Sadly, I didn't get to see Brad (my cell phone battery died before I got to try to call him back), but I did manage to meet Charles Brown (an LBO-talk subscriber whom I've known since the now-defunct Spoon Collective Marxism lists) in person for the first time. Cool!
As for the turnout, I'd say that the police officer quoted by Manny Fernandez and David Nakamura in their Washington Post article is accurate: "Million Worker March in the Washington Post" (October 18, 2004, <http://mailman.lbo-talk.org/pipermail/lbo-talk/Week-of-Mon-20041018/023530.html>). It was in the same league as the first anti-war march on D.C. after the 9/11 terrorist attacks. The anti-war movement's loss of political independence and acquiescence to the hegemony of the pro-war Democratic Party is a political disaster of historic proportions (the impact of which on anti-war activists has been as stupefying as the 9/11 terrorist attacks), and we have to do all we can to recover from demobilization and depoliticization caused by it as soon as possible. The Million Worker March was an important step in our recovery. The next important steps are nationwide anti-war mobilizations on September 3, 2004 (called by United for Peace and Justice among others), the inauguration protest on January 20, 2005 (called by International ANSWER), and March 20, 2005 (in the works) among other things.
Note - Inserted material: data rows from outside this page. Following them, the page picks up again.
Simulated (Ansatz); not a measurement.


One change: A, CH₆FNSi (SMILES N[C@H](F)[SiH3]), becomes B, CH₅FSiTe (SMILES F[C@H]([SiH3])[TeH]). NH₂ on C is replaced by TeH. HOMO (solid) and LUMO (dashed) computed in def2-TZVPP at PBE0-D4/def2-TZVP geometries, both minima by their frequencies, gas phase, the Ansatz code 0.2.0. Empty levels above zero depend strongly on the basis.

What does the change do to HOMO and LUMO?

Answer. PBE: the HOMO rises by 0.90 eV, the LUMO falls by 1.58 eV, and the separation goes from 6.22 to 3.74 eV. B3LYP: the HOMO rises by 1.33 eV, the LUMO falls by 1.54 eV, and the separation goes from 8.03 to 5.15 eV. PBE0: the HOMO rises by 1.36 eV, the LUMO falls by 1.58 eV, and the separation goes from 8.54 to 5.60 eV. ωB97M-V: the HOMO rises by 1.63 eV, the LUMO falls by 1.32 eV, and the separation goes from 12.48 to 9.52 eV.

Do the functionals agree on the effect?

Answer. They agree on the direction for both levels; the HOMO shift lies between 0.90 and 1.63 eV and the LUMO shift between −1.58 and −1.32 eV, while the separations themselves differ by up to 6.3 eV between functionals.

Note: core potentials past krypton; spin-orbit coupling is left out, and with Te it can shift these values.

Doug asks if the Million Worker March was still a success, considering the turnout, but I already answered that question a month ago, before my partner and I organized a bus to the march: "In my view, 10,000 Black and Black-led rank-and-file labor activists organizing on their own initiative are more worth knowing and supporting than 500,000 random whites" ("Learn Why We Need a Million Worker March," September 17, 2004, <http://mailman.lbo-talk.org/pipermail/lbo-talk/Week-of-Mon-20040913/020607.html>). As I expected, the march's participants were proportionally far more working-class and Black -- many of them active in their unions -- than previous national anti-war marches called by ANSWER and UfPJ.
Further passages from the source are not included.